Summer camp is almost finished, and school is about to begin. As a parent of a first grader, I realize there is a whole new ritual to learn. Wondering why the school material list requires you to buy this brand instead of that. Check. Staring at the ceiling instead of sleeping and wondering if we have the right teacher for the year. Check. Making sure that we choose the "right" after school activities. Check. Changing those after-school activities at least three more times. Check, check, and check.
There is a whole process of prepping for school, and we can't mess it up because we worry about how our children will perform. Are they in the right activities that will help them succeed, give them confidence, and take steps toward being successful adults? There is a certain level of anxiety throughout the whole process.
As we schedule, and perhaps even over-schedule, our children into the "perfect" programs, I wonder if we have lost sight of the importance of play. The psychologist Peter Gray (yes, psych majors the author for the most used intro to Psychology textbook) has spent the last half of the century arguing the importance of play. Gray's five common characteristics for play states that:
1) Play is self-chosen and self-directed;
2) Play is activity in which means are more valued than ends;
3) Play has structure, or rules, which are not dictated by physical necessity but emanate from the minds of the players;
4) Play is imaginative, non-literal, mentally removed in some way from “real” or “serious” life;
5) Play involves an active, alert, but non-stressed frame of mind.

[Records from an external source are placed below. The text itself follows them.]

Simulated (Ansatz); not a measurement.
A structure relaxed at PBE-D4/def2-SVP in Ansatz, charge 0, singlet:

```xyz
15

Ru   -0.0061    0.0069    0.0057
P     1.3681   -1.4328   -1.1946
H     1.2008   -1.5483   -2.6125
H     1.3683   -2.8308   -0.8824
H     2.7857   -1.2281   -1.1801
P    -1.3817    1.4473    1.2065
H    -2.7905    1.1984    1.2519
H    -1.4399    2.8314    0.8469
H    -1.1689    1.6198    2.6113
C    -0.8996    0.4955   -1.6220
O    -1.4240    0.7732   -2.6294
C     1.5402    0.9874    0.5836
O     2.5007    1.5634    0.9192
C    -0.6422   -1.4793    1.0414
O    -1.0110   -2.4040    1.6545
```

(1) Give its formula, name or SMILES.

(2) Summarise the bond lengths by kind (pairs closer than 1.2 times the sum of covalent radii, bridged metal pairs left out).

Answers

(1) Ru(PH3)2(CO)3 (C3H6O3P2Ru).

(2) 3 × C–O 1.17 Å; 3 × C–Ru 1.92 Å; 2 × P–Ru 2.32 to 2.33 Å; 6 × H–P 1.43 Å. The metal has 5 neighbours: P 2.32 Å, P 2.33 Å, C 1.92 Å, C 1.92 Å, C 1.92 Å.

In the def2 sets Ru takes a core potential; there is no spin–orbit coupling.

In other words, play means releasing our children to do whatever they want to do. Gray notes that play is not about something you are specifically doing. Instead, play has less to do with what we are doing and more of a combination of how we feel while doing it. Throwing a ball, building something, playing an instrument, digging in the garden might feel like playing to some and work for others.
The philosopher Bernard Suits often gets quoted when people talk about the act of play, in part because his book The Grasshopper: Games, Life and Utopia explores what it means to play games or work. In a nutshell, Suits describes play as “the voluntary attempt to overcome unnecessary obstacles.” In finding the perfect programs for our children, we dismiss the importance of the unnecessary time of play.
But something happens when we step out of our busy and results driven schedules to play. If we think back to our childhoods, we learned a lot about how to interact with others and the world around us through play. Play helped us learn social cues, problem-solving, and confidence building.
A central theme within our congregation's children ministry focuses on telling the story of our faith, but also around play. We want our children to learn how to interact with others, build interpersonal and problem-solving skills, and, ultimately, live out their faith. So, why have we abandoned play as adults?
Over the last 20 years, Playworks has been in the business of working with schools to create play environments during recess. Recently I heard Playworks’ founder and CEO Jill Vialet talk about the importance of play. She shared stories highlighting the importance of letting children figure out things themselves through play and the importance of trusted adults, like coaches, who inspire confidence in children.
Perhaps for us adults, we miss out on the importance of play in our own lives and within the lives of the organizations we are part of. Vialet pointed out that it is the nature of things to fall apart. A closed system, which is not receiving energy outside itself, will diminish. Play brings in new energy.
Children may or may not be part of your rituals for this season. But as we plan our schedules, let's be mindful to include the unnecessary, yet the life-giving and rejuvenating act of play.